But what if, like me, you're neither a Marmite lover nor a Marmite hater? You can't stomach it taken straight, in other words, but you're keen to consider it in a supporting role. Then here are a few suggestions for your consideration:

  • Add a half‑teaspoon or so to soups and stews
  • Stir some into hot polenta
  • Drizzle a small amount over hot ramen noodles or pasta
  • Add it to rasta
  • Swirl some into cheese fondue
  • Smear a little onto tofu cutlets and sear in a hot skillet
  • Put a small dollop on store‑bought or homemade rice cakes
  • When you've emptied a jar, pour hot water inside, slosh, and use the washings as a soup or sauce enhancer

No way? No how? You bought a jar of Marmite, only to discover that you hate it even as a condiment, but you're also a "waste not, want not" sort of person and you don't want to chuck it away in the trash? What then? Well, you could…

  • Smear it on your skin as a barrier against punkies (but watch out for bears!)
  • Try it as carp bait
  • Auction off the jar on eBay
  • Give it to your local NPR or PBS station for their next fundraiser
  • Stick the jar in a dim corner of a big cupboard and forget it
  • Put it out on the curb under a big sign saying "FREE!"
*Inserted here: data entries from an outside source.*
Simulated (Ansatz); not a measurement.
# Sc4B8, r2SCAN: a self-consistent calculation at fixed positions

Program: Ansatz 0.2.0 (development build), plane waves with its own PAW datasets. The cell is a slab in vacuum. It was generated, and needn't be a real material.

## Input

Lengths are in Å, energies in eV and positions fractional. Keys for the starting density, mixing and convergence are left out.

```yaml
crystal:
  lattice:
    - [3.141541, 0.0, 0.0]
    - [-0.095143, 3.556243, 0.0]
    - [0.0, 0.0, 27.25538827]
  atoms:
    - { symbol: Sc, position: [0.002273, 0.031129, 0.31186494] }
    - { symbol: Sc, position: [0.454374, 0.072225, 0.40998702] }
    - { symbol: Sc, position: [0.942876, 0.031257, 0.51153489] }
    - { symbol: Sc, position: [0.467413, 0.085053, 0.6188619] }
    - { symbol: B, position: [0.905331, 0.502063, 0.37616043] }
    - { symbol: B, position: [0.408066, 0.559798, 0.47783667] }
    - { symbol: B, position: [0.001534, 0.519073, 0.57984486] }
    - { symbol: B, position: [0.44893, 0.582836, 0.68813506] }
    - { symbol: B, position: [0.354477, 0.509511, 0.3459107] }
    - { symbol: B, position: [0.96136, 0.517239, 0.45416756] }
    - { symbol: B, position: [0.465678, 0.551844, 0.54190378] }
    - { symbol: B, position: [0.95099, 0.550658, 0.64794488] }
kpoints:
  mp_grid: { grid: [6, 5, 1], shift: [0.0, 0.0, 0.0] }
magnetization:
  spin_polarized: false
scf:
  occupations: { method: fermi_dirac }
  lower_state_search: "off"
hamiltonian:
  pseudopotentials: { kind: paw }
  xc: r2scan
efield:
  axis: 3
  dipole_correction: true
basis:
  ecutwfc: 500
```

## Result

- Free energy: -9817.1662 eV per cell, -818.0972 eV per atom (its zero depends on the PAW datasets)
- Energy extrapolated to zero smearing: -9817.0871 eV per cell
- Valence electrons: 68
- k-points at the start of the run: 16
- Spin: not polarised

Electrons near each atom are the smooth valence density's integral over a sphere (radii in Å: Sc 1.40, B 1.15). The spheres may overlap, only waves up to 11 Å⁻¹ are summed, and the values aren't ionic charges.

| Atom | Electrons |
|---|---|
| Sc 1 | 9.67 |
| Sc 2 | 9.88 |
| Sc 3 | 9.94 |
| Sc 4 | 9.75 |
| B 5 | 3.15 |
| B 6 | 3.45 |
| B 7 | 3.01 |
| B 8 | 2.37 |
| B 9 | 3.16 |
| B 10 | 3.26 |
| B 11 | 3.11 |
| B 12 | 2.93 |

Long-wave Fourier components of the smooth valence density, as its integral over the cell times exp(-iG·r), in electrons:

These last suggestions were made with my tongue wedged firmly in my cheek, of course — though you're certainly welcome to give them a try. But I hope you'll decide to eat your Marmite, instead. Why should Paddington have all the fun?

 

Marmite Possibilities

 

Marmite? It's not yet a household word among paddlers on this side of the Pond. But it could be. Used sparingly, as a condiment rather than a spread, Marmite lends an intriguing depth of flavor to dishes that can stand a little help. This isn't a bad thing on a long trip, when the camp cook has to fight the battle of the blands every day. That said, it's a safe bet that Marmite's not going to become a mainstay of my paddling menu. You might feel differently, though. A lot of folks are wild about the stuff, and a little extra salt probably won't hurt on hot summer days when the sweat is rolling off your back. So — if you're of an experimental turn of mind — invest in a jar of Marmite and see for yourself. Will you love it or hate it? You won't know if you don't try. That's alimentary, right?